1906, 1911, 1916-1917, 1925 (Viking River); Galarsa v. Dolgen California, LLC (2023) 88 Cal.App.5th 639; Piplack v. In-N-Out
Burgers (2023) 88 Cal.App.5th 1281; Gregg v. Uber Technologies, Inc.
(2023) 89 Cal.App.5th 786 (Gregg); Seifu v. Lyft, Inc. (2023) 89
Cal.App.5th 1129 (Seifu).) In
contrast, here, defendant’s agreement followed California law and expressly did
not include a waiver of PAGA claims, which would have been unenforceable. As plaintiff contends, the parties never
agreed to waive any PAGA claims or to require that PAGA claims be brought via binding
arbitration instead of in court.
In their papers,
the parties agree that because they entered this contract before the United
States Supreme Court decided Viking River, at the time there was no division of arbitrable
“individual” PAGA claims and non-arbitrable “representative” PAGA claims. That was the state of the law at the time. (Kim v. Reins
International California, Inc. (2020) 9 Cal.5th 73,
87 [“There is no individual component to a PAGA action because ‘ “every PAGA action ... is a representative action on behalf of the state” ’
”].)
Plaintiff argues that in light of the state of the law, the parties
necessarily intended to exclude all PAGA claims from the arbitration
agreement. Defendant argues that, when
read in conjunction with the rest of the contract, this language shows the
parties intended to exclude only PAGA claims on behalf of other aggrieved
employees—not any individual PAGA claims.
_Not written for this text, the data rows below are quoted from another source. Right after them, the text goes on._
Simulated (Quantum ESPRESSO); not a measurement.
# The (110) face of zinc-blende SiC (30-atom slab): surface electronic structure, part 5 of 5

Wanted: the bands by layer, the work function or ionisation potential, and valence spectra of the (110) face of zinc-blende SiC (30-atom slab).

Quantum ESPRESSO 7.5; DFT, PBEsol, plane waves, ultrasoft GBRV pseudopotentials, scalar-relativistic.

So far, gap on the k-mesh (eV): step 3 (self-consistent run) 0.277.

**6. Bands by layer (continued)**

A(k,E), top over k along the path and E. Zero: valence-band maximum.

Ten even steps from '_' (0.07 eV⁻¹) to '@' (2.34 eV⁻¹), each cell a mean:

Though the provision excludes “[p]rivate attorney general representative
actions,” use of the word “representative” does not mean the parties
intended only to exclude actions where the plaintiff represents other aggrieved
employees. “The Viking River court explained that PAGA claims
are ‘representative’ in two ways: first, all PAGA claims are ‘representative’
because a plaintiff brings a PAGA claim as an agent or proxy for the
state. [Citation.] Second, some PAGA claims are ‘representative’
because they are brought by employees to address violations suffered by other
employees, as well as themselves.” (Seifu,
supra, 89 Cal.App.5th at p. 1131.)
The Court of
Appeal’s opinion in Gregg is instructive. There, the parties’ arbitration agreement did
not merely refer to PAGA “representative actions.” Instead, the two relevant provisions
expressly applied to a PAGA representative action “brought on behalf of
others.” First, the severance clause
provided that, if the PAGA waiver was found unenforceable, “any representative
action brought under PAGA on behalf of others must be litigated in a civil
court of competent jurisdiction and not in arbitration.” (Gregg, supra, 89 Cal.App.5th at p.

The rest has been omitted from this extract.